This allowed commanders to visualise how the transition process was progressing in specific areas, thus enabling them to allocate resources such as training teams and combat forces. Explaining her role in theatre further Vicki said:
I worked across all HQ branches and with a range of ranks, from Lance Corporals to the Brigadier. Quite often the TFH Brigadier, Ed Davis [3 Commando Brigade], would come to see us and get a download of our observations based on the data that had been collected and loaded into the database.
Vicki said that she has benefited from her deployments, with vast improvements in her communication skills, and particularly her briefing style to the military.
She has recently accepted a new role as the Reachback Manager within the Policy and Capability Department’s Deployments Team, a role that will make use of the knowledge she gained in theatre.
As part of her duties she will be the point of contact for science and technology questions posed through other deployed Operational Analysts and military and MOD staff. She will also be fielding questions from Dstl and MOD out to theatre.

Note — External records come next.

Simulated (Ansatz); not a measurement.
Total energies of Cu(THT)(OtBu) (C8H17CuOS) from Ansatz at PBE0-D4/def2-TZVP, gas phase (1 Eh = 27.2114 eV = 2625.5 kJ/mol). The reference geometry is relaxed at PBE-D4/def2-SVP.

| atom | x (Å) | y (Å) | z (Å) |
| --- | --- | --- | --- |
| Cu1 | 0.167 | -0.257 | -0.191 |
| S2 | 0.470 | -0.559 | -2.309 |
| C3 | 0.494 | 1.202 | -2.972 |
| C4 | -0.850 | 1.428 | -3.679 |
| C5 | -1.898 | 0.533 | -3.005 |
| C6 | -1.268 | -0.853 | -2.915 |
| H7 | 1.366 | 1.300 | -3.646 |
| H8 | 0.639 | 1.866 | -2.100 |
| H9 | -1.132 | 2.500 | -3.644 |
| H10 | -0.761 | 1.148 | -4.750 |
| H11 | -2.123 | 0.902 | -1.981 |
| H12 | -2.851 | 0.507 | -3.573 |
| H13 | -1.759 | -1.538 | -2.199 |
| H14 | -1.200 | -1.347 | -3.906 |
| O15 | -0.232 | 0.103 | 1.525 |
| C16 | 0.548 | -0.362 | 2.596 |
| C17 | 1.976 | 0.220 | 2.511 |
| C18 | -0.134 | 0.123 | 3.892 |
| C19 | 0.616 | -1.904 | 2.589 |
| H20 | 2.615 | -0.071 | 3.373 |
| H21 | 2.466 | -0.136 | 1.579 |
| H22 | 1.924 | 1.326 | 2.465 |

Describing her experiences in Afghanistan Vicki said:
A deployment can feel like a roller coaster, with a single day posing multiple problems across a diverse range of subjects, and all of this while working in a busy and harsh military environment.
There are two OA posts within HQ Task Force Helmand, so you always have a Dstl colleague who you can discuss work with and someone to peer review outputs before you deliver to the customer.
Being awarded the ‘Commander’s Coin’ from 3 Commando Brigade’s Brigadier Ed Davis in July 2011 was an immensely proud moment for me, and gave recognition to the value he placed on the OA role to deliver honest, timely and impartial advice.
Sian Manning deployed as an Operational Analyst within HQ Task Force Helmand at Lashkar Gah for four-and-a-half months in the summer of 2010. Explaining her decision to deploy she said:
I have always been interested in the operational environment and had actively sought opportunities to contribute to the ‘pointy end’ of Dstl’s work since starting here.
Traditional projects back at Dstl, and particularly the lab environment I came from, can span several years, and the impact of some of this work may never be obvious to the research teams who have worked on it. In theatre you see the impact of your work immediately.
Much of Sian’s work in Afghanistan was kinetic analysis to better understand things like the nature of the threat, how insurgent activity was evolving throughout the campaign, and what effect ISAF movement had on this activity.
Some of the data for this analysis came from a large database populated each day by Sian and her other OA colleague based at Lashkar Gah. They were responsible for the data entry and data quality of this database as well as the subsequent analysis. Sian said:
While the daily data entry task was onerous, I relished the opportunity to read in detail every day about the kinetic activity that was occurring around me. This gave me an immense situational awareness.
One day I noted a certain type of attack which I thought I had seen reported a few days earlier, and perhaps a few days prior to that but couldn’t be sure.
A quick check through the data, and a spot of analysis, and I had potentially spotted an emerging threat which I duly reported to the relevant working groups, allowing decisions to be taken on the necessary action.
Describing her experiences in Afghanistan Sian said:
The OA role in theatre is intense, interesting, and it has real impact as the analysis is used to inform and aid the very real military decision-making process at all levels. In HQ Task Force Helmand important decisions were being made hourly, seven-days-a-week - the pace can be relentless.
My deployment gave me a deeper understanding of military structure and military language, which has undoubtedly been useful back in the UK as my current role is within the Support to Operations environment.
Today, Thursday 8 March 2012, is International Women’s Day, a global day celebrating the economic, political and social achievements of women past, present and future.